NYK Line has chosen WinGD’s hybrid energy systems for four newbuild pure car and truck carriers (PCTC). The carriers will run on liquefied natural gas (LNG), with WinGD’s 7X62DF-2.1 two-stroke engines coupled with shaft generators, DC-links and battery systems.
Combined with other ship design enhancements, the LNG-battery configuration is expected to cut overall CO2 equivalent emissions by around 40 per cent compared to conventionally powered vessels operating on heavy fuel oil, taking them beyond IMO’s 2030 target for cutting greenhouse gas (GHG) emissions.
WinGD has optimised spinning reserves, peak shaving, and energy flow to run the main engine constantly at its sweet spot while avoiding inefficient generator loads. WinGD will be responsible for the system integration and system-level energy management, through WinGD’s new Hybrid Control System.
“Battery hybrid technology improves fuel efficiency and emissions by mitigating main engine and electrical generator load fluctuations,” said Mr. Keita. Fukunaga, deputy manager/ ship design team/ technical group at NYK LINE. “This project is an important step in our plan to replace current vessels to newly built LNG-fuelled PCTCs, reducing the fleet’s carbon intensity by 50 per cent by 2050. We are delighted to contract with WinGD to integrate this innovative power and propulsion arrangement.”

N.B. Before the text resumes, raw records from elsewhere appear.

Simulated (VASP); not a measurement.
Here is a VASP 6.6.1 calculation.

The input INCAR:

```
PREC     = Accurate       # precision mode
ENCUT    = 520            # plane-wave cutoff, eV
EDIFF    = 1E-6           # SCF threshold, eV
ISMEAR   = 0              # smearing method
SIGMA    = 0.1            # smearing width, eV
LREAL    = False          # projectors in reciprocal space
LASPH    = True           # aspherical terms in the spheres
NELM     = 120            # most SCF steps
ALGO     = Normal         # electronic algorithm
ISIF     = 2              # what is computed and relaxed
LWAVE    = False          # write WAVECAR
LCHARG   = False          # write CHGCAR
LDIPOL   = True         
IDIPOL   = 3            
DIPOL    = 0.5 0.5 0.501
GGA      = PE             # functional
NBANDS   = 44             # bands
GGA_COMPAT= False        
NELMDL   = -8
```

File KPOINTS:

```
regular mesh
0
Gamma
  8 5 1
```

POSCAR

WinGD program portfolio manager digital & hybrid Stefan Goranov added: “An appropriately controlled hybrid energy system is emerging as one of the most cost-effective solutions for deep-sea vessels to meet future environmental targets, combining the high efficiency of low-speed two-stroke engines with optimally sized electric drives, machines, and energy storage units. This important landmark showcases WinGD’s core engine development expertise and the extensive investments we have been making to understanding how to optimise the operational characteristics of integrated hybrid systems.”
The vessels will be built by China Merchants JinLing Shipyard (Nanjing) for delivery in 2023. They are expected to be assigned to transport vehicles mainly between Europe and the Middle East.